Just to clarify, are you replying to the OP of this topic, or the models who use their watermark as advertising on their feed?
 
I remember developing an encoding method that synced with a twitch site app. It basically worked like the old scrambled cable method. The raw stream was implanted with an overlay that scrambled and oscillated the video at a random frequency with a sync code. When the sync code was put into the twitch side it would realign the video to near perfect quality(though it did use more CPU on the views side). I got it basically working but then forgot about it. Maybe it's worth pulling it out and seeing if I can turn the client side to a chrome ad in. This way when the model is doing stuff in free chat she can 'scramble' the cable and give codes to the tippers. I actually planned to use it to allow twitch content that would nobody be reportable to be concealable at the streamers will or letting a twitch streamer to offer a 'rated M' package (I actually called it Rated M I thought it was a cool name).
 
Reminds me of this thread where I yelled a lot and OP got banhammered :p
https://www.ambercutie.com/forums/threads/the-technology-that-will-stop-piracy.23989/

The main issue is... you figured out the username of the person who recorded you. Good job. What do you do with that information to stop them? Maybe you can get them banned, probably not even. Yes, they'll make a new account with another prepaid or even stolen card. You say:

Yes, a serial offender could create new a new username, but most of these guys are scummy opportunists, not stalkers. Most of them will not work that hard, and if you cut them off they will just spend time on easier targets. Yes, some of them are stalkers. The technology I described will not address that case.

but in my experience most ARE scummy serial offenders. Granted, I don't work on CB anymore. But it's the same guys uploading things from C4S, it's the same guys joining monthly subscriptions and ripping every video, it's the same guys recording gold shows on SM, it's absolutely the same guys recording public shows on MFC and CB where this idea won't work at all unless the site itself gave a different feed to every user (and even then, hardly helpful, since you don't actually have to be logged in...) In the rare case where it's a one on one show of mine that gets recorded... Personally I wouldn't need anything like a watermark or even a timestamp to remember it (though I do make actual written notes about most of my shows!) Its also much less common than public shows or clips getting spread, so... I hardly care to begin with.

As for:

In a lot of cases, I am guessing that just confronting that user alone is going to result in the content getting taken down.

Yeah, I'm personally guessing not.

Any case, this has still barely worked even for things like Oscar screeners, so good luck with that.
 
Reminds me of this thread where I yelled a lot and OP got banhammered :p
https://www.ambercutie.com/forums/threads/the-technology-that-will-stop-piracy.23989/

Well that person was obviously selling a product and also was not good at listening to valid objections. I am not so vested in any one solution.

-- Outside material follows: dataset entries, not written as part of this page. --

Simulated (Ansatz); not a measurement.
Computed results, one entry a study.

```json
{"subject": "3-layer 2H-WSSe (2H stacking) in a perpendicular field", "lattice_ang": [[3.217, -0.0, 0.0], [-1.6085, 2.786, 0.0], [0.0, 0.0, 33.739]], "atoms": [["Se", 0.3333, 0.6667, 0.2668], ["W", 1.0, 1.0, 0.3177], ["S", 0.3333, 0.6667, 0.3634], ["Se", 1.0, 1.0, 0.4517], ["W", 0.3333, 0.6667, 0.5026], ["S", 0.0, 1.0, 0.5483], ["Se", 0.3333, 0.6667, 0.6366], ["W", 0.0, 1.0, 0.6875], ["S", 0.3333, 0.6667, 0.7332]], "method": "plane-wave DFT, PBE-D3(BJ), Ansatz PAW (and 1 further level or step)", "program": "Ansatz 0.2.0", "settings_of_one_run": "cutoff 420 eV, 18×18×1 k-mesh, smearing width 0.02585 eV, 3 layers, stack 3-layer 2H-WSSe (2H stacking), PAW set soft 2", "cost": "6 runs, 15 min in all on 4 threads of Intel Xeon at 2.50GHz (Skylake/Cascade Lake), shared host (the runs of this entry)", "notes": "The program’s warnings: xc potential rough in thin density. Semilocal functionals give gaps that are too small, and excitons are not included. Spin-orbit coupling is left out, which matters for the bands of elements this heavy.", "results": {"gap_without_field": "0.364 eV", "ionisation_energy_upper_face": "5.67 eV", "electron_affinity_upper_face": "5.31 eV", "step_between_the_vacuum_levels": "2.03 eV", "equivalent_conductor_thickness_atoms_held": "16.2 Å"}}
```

The main issue is... you figured out the username of the person who recorded you. Good job. What do you do with that information to stop them? Maybe you can get them banned, probably not even. Yes, they'll make a new account with another prepaid or even stolen card. You say:

but in my experience most ARE scummy serial offenders. Granted, I don't work on CB anymore. But it's the same guys uploading things from C4S, it's the same guys joining monthly subscriptions and ripping every video, it's the same guys recording gold shows on SM, it's absolutely the same guys recording public shows on MFC and CB where this idea won't work at all unless the site itself gave a different feed to every user (and even then, hardly helpful, since you don't actually have to be logged in...) In the rare case where it's a one on one show of mine that gets recorded... Personally I wouldn't need anything like a watermark or even a timestamp to remember it (though I do make actual written notes about most of my shows!) Its also much less common than public shows or clips getting spread, so... I hardly care to begin with.

I agree no one is going to stop the recording of public shows.

For one-on-one private shows, I believe people might remember shows they did in the last few weeks, but if you discover content that is months old tracing back to your notes is going to be a tough exercise for some people.

In the end, your point seems to be that the offender will just fold his operation when caught and immediately open up shop using new account and new stolen credit card. That's a valid point. Could sites like MFC/CB partly address this by giving models the option to deny privates or groups automatically to any user whose account is less than 120 days old and who has not purchased tokens by a certified payment method like a wire transfer? Then at that point some kind of fingerprinting technology lets you stop doing business with the offender, and the 120-day rule then stops the new account creation from getting around the block. Since the account is using a stolen card, it probably is not going to survive 120 days to reach a point where it can then qualify for new privates.
 
Could sites like MFC/CB partly address this by giving models the option to deny privates or groups automatically to any user whose account is less than 120 days old and who has not purchased tokens by a certified payment method like a wire transfer?

I suppose they could, but for a problem that I don't hear models complaining about very frequently at all, I doubt it's in anyone's interest to build in a function that cripples the site for new members. Especially when so much of the whole economy of camsites depends on signing up new users and on guys with boners making impulsive decisions.